Biden Tells World U.S. Ready to Lead Fight on Climate Change
(Bloomberg) -- President Joe Biden said the U.S. is ready to be a leader again in the fight against climate change, addressing a United Nations conference in Glasgow, Scotland, despite offering no new plans to step up his country’s ambitions and continued discord at home over his proposal to spend hundreds of billions advancing clean energy.
The Biden administration will “demonstrate to the world the United States is not only back at the table, hopefully leading by the power of our example,” the president said Monday in a speech to the summit. “I know it hasn’t been the case and that’s why my administration is working overtime to show that our climate commitment is action, not words.”
“There’s no more time to hang back or sit on a fence or argue amongst ourselves,” he said. “This is the challenge of our collective lifetimes.”
High energy prices, he added, only underscore the need to diversify sources and adopt new clean-energy technology.
Biden had already announced efforts to boost spending on climate finance and strengthen federal curbs on greenhouse gas emissions before his Glasgow speech. And he promised more announcements to come from the U.S. during the summit on forestry, agriculture and methane.
Still, his speech -- wedged alongside presentations from other leaders warning that encroaching seas and intense heat waves are creating unlivable conditions back home -- was devoid of any major new pronouncements or commitments from the world’s No. 2 greenhouse gas emitter.
“Biden is at Glasgow empty-handed, with nothing but words on paper,” said Varshini Prakash, executive director of the Sunrise Movement, in an emailed statement after the president’s speech. “It is humiliating and fails to meet the moment that we’re in.”
Biden said the U.S. would lay out a long-term strategy to reach net-zero emissions by mid-century. Though there are multiple paths to reach those goals, the White House says they all build on the same foundation of rapidly electrifying cars and buildings while shifting to zero-emission fuels to supply their power.
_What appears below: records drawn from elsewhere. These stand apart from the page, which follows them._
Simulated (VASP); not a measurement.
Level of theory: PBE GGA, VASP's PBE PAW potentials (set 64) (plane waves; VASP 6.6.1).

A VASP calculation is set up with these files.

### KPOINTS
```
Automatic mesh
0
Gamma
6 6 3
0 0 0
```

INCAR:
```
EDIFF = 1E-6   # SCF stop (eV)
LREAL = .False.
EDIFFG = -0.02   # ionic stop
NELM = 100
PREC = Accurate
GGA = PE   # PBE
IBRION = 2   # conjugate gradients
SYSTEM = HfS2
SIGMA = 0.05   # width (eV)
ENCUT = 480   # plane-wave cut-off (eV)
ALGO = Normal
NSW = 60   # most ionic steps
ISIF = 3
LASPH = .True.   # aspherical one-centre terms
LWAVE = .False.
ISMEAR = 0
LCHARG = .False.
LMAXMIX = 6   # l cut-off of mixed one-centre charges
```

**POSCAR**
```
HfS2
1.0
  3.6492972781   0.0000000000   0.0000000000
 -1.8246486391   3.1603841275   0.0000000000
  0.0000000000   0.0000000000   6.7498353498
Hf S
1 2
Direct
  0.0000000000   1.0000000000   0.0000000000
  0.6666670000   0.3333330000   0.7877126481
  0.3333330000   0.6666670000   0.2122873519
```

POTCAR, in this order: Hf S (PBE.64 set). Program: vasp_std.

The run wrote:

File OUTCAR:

Under that blueprint released Monday, the U.S. also needs to improve efficiency, pare methane and boost efforts to strip carbon dioxide from the atmosphere.
“The science is clear. We only have a brief window left before us to raise our ambitions,” Biden said. “This is the decisive decade in which we have an opportunity to prove ourselves.”
Biden proposed that the U.S. government spend $3 billion a year to help vulnerable nations adapt to rising seas, droughts and other consequences of global warming. That would be part of the $11.4 billion the president has already promised to provide for climate finance each year by 2024, all of which would need congressional approval.
But his pledge falls well short of calls for half of climate finance to go toward adaptation.
“God save the planet,” Biden said to conclude his speech to the summit. In a session of the conference afterward, he apologized for the administration of President Donald Trump, who tried to abandon the 2015 Paris Agreement on climate.
“I guess I shouldn’t apologize but I do apologize for the fact the United States, the last administration, pulled out of the Paris accords and put us sort of behind the eight ball a little bit,” he said, adding that he believes Americans have since “seen the Lord” on climate change.
Biden came to the Glasgow conference without some of the momentum he’d hoped to harness. The U.S. president was unable to convince Democrats to push forward on a vote on his massive infrastructure legislation -- which contains key climate provisions -- before he left Washington.
Liberals in his party have said they will not vote for that measure until the U.S. Senate advances a separate bill that includes $555 billion in additional spending to propel clean energy and fight climate change.
The overall U.S. plan would, among other things, expand incentives for the use of solar power and electric vehicles while putting hundreds of thousands of Americans to work in a Civilian Climate Corps to cap abandoned oil wells and make homes more energy efficient.
Biden boasted last week that if enacted, that plan -- which would be the largest investment to combat the climate crisis in U.S. history -- would reduce U.S. emissions well over a gigaton by 2030.
Yet it remains a draft proposal despite months of negotiations, and that carries the risk of consigning Glasgow to a long line of broken or half-fulfilled U.S. promises on climate, from the Senate’s failure to ratify the Kyoto treaty to the Trump administration’s withdrawal from the Paris agreement to a failure -- so far -- to deliver billions pledged to help developing nations address climate change.
Skeptics argue it is hard to convince other nations to make pledges on reducing their reliance on fossil fuels and setting emissions targets when the U.S. itself cannot move such policies through Congress. Biden said “every major economy” needs to “enhance” emissions targets set in the Paris accord.
White House officials say other leaders are savvy enough to understand that the legislative process is messy, and progress in the negotiations -- coupled with the White House’s regulatory actions -- are indication enough that the administration will accomplish meaningful change.
The White House also plans to release a national climate strategy on Monday that illustrates how the U.S. can meet its global climate commitments by rapidly electrifying transportation and buildings while decarbonizing the power sector that supplies them.
During the conference, Michael Bloomberg, the founder and majority owner of Bloomberg LP, the parent company of Bloomberg News, unveiled a new effort to push nations to phase out coal use.